Absolute convergence: ratio/root test n/n^n

[SpicyPepper]

Homework Statement

Doing some problems from textbook, I need to determine whether the series is absolutely convergent, conditionally convergent, or divergent.

n!/n^n

I plugged it into WA, and it says the series doesn't converge, but I'm not sure how to figure it out.

Homework Equations

The Attempt at a Solution

First, I applied the root test

lim n->inf \frac{(n+1)!}{(n+1)^n} * \frac{n^n}{n!}

lim n->inf \frac{(n+1)n!}{(n+1)(n+1)^n} * \frac{n^n}{n!}

I reduce this, and apply the root test:

lim n->inf \sqrt[n]{\frac{n^n}{(n+1)^n}}

lim n->inf \frac{n}{n+1}

lim n->inf \frac{1}{1 + 1/n}

= 1

1 means that it's inconclusive. I'm not sure if I applied the tests incorrectly or if I'm supposed to try something else.

 

[Billy Bob]

It seems you took the root of the ratio. That's wrong. Don't combine the two tests. Use one or the other.

The ratio test will work. (Your first step has a typo, but the second step has fixed it.) To finish it off, observe

\frac{n^n}{(n+1)^n}=\frac{1}{\left( \frac{n+1}{n} \right)^n}=\frac{1}{\left( 1+\frac{1}{n} \right)^n}.

The last expression has a famous limit.

Actually the series converges, and as a double check using the comparison test, it is less than 2/n^2.

 

[SpicyPepper]

It seems you took the root of the ratio. That's wrong. Don't combine the two tests. Use one or the other.

The ratio test will work. (Your first step has a typo, but the second step has fixed it.) To finish it off, observe

\frac{n^n}{(n+1)^n}=\frac{1}{\left( \frac{n+1}{n} \right)^n}=\frac{1}{\left( 1+\frac{1}{n} \right)^n}.

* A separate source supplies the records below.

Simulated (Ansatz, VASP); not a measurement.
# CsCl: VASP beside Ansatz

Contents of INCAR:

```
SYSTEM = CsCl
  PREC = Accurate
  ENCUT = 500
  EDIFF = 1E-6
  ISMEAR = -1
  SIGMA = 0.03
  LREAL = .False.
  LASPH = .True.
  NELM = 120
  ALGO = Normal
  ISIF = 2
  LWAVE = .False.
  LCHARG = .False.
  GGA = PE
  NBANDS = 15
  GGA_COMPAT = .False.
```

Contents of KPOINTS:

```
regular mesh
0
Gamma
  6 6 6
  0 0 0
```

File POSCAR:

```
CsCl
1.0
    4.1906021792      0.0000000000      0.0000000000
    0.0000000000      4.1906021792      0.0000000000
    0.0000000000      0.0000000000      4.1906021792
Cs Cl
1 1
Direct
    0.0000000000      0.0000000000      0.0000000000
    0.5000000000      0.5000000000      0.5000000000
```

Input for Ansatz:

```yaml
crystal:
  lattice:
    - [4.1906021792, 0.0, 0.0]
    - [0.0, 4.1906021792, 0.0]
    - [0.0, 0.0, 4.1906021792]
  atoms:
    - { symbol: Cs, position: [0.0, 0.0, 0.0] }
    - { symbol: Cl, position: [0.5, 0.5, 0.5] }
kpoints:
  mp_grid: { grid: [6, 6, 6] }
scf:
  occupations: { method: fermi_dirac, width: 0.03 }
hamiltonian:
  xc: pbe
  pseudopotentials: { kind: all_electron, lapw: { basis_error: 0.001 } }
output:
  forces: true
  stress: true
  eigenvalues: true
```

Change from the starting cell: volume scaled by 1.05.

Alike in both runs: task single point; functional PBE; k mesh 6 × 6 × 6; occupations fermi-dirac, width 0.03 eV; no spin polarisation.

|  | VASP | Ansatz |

The last expression has a famous limit.

Actually the series converges, and as a double check using the comparison test, it is less than 2/n^2.

Thanks for mentioning the typos, I see them. I meant to say I applied the ratio test first, and the exponent in the denominator of my first line should be n+1.

I remember the limit from deriving it with L'Hopital's rule, 1/e. Thanks, I simply didn't see I could reduce it by dividing by n^n/n^n.